There is much to chew and savour here. Her sounds roll and wallop around in my mouth, her “ing” constructions propel me into a story where I too, am mapless yet strangely at home. And her line breaks, conduct her music, slow me down. Help me pay closer attention.

Your smoothing, your sinking in. Mornings or mooring, or wallowing
Jericho: tapioca air indolent. I am still there, supple and driftwood,
      you lovely,
You loved me, your memory dark and west, thoughts like tugboats
       stitching
The horizon, you pulling me, my pudding, my thin crustacean,
       sideways

And then questions come and do their own quick disrupting; pull and tear at old scars; make more pointed, the images.

Why is pain so much better than nothing?
      Or
The mark of it more understandable? Why is saying nothing so
      much better?

Here is what Queyras says about the questions in POETRY:

I can say here, outside of the poem, that to me the questions speak about propriety. How we are told we should grieve, how we are told to be, or act, in the face of kloss. In general my family seems to be the silent type, so where does thee grieving go/ It is internalizede, and it becomes something else. I’m tempted to wail, to let my body feel the loss and track the physical as well as psychological journey of grieving.

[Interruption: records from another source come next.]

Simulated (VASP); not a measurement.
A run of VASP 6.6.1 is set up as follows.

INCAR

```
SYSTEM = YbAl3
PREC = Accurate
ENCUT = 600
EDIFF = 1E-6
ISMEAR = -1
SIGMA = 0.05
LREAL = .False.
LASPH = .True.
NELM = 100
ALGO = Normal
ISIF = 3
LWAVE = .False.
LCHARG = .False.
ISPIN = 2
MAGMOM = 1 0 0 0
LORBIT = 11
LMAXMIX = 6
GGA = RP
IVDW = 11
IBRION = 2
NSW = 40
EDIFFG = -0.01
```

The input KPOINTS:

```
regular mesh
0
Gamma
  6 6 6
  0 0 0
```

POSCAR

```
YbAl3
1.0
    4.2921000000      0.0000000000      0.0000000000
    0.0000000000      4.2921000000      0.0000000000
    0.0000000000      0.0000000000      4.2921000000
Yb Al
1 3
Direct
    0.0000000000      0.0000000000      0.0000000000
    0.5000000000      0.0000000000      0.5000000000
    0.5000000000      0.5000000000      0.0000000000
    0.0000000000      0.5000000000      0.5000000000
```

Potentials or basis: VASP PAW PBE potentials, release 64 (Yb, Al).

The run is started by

Another series of her poems, these ones in Expressway, have received particular acclaim. Three Dreams of the Expressway originally published in The Malahat Review won gold at the Canadian National Magazine Awards in 2010. These poems are not as lyrical or meditative as the ones from Euphoria. They carry a more forceful, polemical, declarative tone. Here is the first part:

1
  Dismantling

The men build and the women dismantle.
On this day the women appear one by one,
Despite our best theories, they drop their

Laptops and iPods, they leave their magazines,
They step down from elliptical trainers, out of
The boxing ring, tummies flat and minds share,

They move out of the domestic sphere, they
Move away from the office towers, they come
Down to the expressways with pickaxes, they come

With hammers, they come, suddenly clear,
Suddenly swinging hammers, they say, This
Is a metaphor too unwieldy, they say, This

Is a symbol that has undone us,
they say,
This is the beginning of unmaking, they say
The future is in doing the thing right, the future

Of the economy is in the undoing
, they say
No more. You have come to the end of
The sound stage, they say. You have hit a brick wall,

They say, The possible is now inside, they say,
The new is reshaping the old, they say, the new
Plastic is the old infrastructures, they say, Let the

Planet for the planet be
, they say,
They say, risking everything, they say, Let the gaze
shift back to the probable, leave the untouched

Untouched, let the whales and elephants graze, the
Gaze turn inward, let the gaze turn in on itself.
And the women with their pickaxes unmaking.

from Expressway, Coach House Books, 2009

This is a “big” poem. In the sense that it moves out of the personal into the social, the political. A poem, that Patrick Lane, calls a poem of greater understanding. These poems are challenging. They can become dry, didactic and at worst, preachy. They can lose their distance. Stephen Dunn’s Oklahoma City, Jane Hirschfield’s Manners, Rwanda and Mary Oliver’s 1945-1985: Poem for the Anniversary are examples of these poems that work well.

And Queyras pulls it off as well. I enjoy the sinewy reach of this poem; its repetitions that create an incantatory tone. She makes a point, yes. Woman are needed to change the world, its ruinous course. But she does it I think, deftly and poetically and the meaning doesn’t overwhelm the poetry. I buy in. Could have been easy not to if the writing wasn’t as good. I am a guy afterall!

I leave the poem with lines and words that stay and echo:  This is a metaphor too unwieldy. Yes! ….the/Gaze turn inward, let the gaze turn in on itself . And the last line so memorable: And the women with their pickaxes unmaking.  Oh, if only. If only women and men could make a great unmaking. Queyras has , in this poem, turned poetry into a pickaxe. If only it could help make such an unmaking.